ABOARD THE COSTA MEDITERRANEA –– When you learn Costa Mediterranea’s boat drill is at 10:15 p.m., you know it is an unusual cruise. Boat drills usually take place around 4 or 5 p.m. The itinerary and length of these cruises are also unusual.
The unusual itinerary goes from Nassau in the Bahamas to Samana in the Dominican Republic, Tortola in the British Virgin Islands, St. John’s in the U.S.V.I., Antigua, Guadeloupe, St. Maarten (the Dutch side) and Freeport in the Bahamas. This wide selection of Caribbean islands has attracted many international travelers to this, the first sailing on this route.

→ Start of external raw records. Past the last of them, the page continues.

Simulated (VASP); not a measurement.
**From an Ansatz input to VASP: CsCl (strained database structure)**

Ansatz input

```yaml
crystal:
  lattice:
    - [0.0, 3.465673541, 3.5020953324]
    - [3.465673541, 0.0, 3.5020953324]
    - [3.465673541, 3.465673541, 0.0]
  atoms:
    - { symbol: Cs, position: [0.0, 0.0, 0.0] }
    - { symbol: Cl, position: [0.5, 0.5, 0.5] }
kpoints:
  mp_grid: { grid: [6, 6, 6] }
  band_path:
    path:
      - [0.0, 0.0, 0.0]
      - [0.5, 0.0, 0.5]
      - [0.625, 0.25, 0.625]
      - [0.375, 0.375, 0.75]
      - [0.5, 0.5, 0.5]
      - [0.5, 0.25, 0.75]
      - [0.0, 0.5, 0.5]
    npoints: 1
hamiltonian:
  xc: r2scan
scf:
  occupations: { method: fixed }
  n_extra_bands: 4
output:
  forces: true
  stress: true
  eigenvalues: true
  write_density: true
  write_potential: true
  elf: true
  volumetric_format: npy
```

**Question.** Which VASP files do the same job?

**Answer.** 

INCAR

Costa has designed these 11-day itineraries to expose these multi-cultural islands to the world. I met a young couple at breakfast yesterday who were especially eager to head to the Atlantis resort when we docked in Nassau. In fact, Atlantis seemed to be the most popular attraction on the island. Other passengers are excited to see the Baths on Virgin Gorda (reachable from Tortola) and a few are planning to take the ferry from St. Maarten to Anguilla.
Now 10 years old, and a sister to Costa Atlantica, the Mediterranea is quite lovely. Designed by noted ship designer Joe Farcus, the vessel has been well maintained. Cabins and public rooms are great. The Osiris Theater where nightly productions take place hosts port lecturers and the like during the Day. The three-level showroom is a melange of mixed patterns in upholstery and carpeting, with huge Egyptian murals and symbols on every inch of wall space.
It has just come over from the Mediterranean and shop staff in the boutique on Via Condotti are changing prices from euro to dollars and room stewards are discovering Americans want washcloths and ice in their cabins while the Lido deck is now offering iced tea for those thirsty Americans.
It is changing world, not only a changing itinerary and fun to watch.